My 14-year-old son is being bullied in school as well as on social media by few of his classmates and some senior students. So in effect, it feels like he is being bullied 24/7. He has become more aggressive. How can I help him? — Sheetal Malik, Pune
Bullying is a very complex problem and as parents, you need to tread carefully to ensure that you don’t escalate it. Have a one-on-one conversation with him to find out how he is coping with the situation and brainstorm solutions. To cope with bullying, your son needs to develop assertiveness and must also learn to pick his battles wisely.

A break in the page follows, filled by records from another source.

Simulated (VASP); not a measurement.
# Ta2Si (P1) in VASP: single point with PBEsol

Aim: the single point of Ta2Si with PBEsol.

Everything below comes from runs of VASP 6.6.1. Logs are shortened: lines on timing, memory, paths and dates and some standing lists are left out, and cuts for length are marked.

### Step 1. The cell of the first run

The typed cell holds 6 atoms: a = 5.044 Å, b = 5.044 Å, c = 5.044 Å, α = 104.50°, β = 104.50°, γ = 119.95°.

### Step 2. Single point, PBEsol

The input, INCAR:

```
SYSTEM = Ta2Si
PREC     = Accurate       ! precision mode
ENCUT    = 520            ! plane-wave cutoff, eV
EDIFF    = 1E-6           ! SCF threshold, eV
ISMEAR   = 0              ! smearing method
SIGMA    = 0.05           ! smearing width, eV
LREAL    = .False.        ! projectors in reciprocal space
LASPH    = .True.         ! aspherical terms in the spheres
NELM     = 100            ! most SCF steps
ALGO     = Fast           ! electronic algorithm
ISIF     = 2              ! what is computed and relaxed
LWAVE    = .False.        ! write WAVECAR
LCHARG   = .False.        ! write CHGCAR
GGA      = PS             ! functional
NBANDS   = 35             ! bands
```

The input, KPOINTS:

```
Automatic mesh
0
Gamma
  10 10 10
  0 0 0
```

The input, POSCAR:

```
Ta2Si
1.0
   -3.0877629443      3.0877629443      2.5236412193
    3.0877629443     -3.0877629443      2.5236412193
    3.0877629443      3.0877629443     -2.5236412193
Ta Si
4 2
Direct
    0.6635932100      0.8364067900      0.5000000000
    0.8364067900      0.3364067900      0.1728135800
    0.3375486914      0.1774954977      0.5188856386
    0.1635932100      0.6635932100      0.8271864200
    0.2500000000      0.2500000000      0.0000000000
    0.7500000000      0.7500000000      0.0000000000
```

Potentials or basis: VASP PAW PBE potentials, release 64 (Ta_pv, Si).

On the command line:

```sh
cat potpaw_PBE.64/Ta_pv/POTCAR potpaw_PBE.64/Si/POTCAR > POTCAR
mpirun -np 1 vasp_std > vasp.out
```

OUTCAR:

Bullies thrive on provoking others to react. Encourageyour son to hang out with small groups of friends as bullies often target lone individuals. Avoid the temptation to take things into your own hands and confront the bully as this may increase provocation. Counsel him that if he is assertive, the bully loses power. Most bullying starts with verbal taunting. Advise him not to argue and that it’s best to ignore jibes and move on. If bullying has affected a large number of students please report it to the school management through your PTA.
Why are male children hopelessly addicted to video games? And why is it that every time I try to stop my 12-year-old son from playing on Playstation 4 or the mobile, we literally come to blows? I have tried banning video games but that just makes him more adamant. I have also noticed that whenever he plays video games, he tends to eat a lot of junk food. Is this a phase, will he outgrow it when he turns 15 years? Please advise. — Saranya Gopalan, Chennai
Don’t indulge in self-rationalisation. Video gaming addiction is not a phase. Unless you step in with rules and regulations to restrict usage and/or discard the gaming device, it will only increase. Gaming addiction has been equated with cocaine addiction! But before you jettison the gaming devices from the house, please ensure that all family members are in agreement and will not give in to his entreaties. Stop buying gadgets and don’t use them as incentives for good behaviour. I also suggest that you make special efforts to sign up your son for sports and fitness classes or any other hobby that interests him. If you are unable to achieve success, please seek professional help. It usually takes six-eight months for positive behaviour changes to set in.
I’m a divorced single mother who works long hours. Therefore I’m forced to depend on my mother to take care of my 10-year-old daughter. But she has very different ideas about raising children, and I don’t want my daughter to grow up with old-fashioned values about what women should or should not do. How do I cope with this situation? — Mini M, Bangalore
You and your mother need to set certain basic ground rules for parenting. Choose a time when both of you are calm and willing to receive feedback from each other. Start small and work on issues on which there is mutual agreement before you move to disputed subjects. I also highly recommend that you spend quality one-on-one time with your daughter, engaging in activities which both of you enjoy. This will help balance out some of the negative views she has heard. Use this time to bond with your daughter, support and listen to her points of view, and please don’t denigrate your mother.
Your child needs to understand and appreciate that each person has differing world views. Your mother has stepped in to support you in the way she knows best, though it is not ideal. Thank your mother often and let her know that though you have differing opinions, you value her support.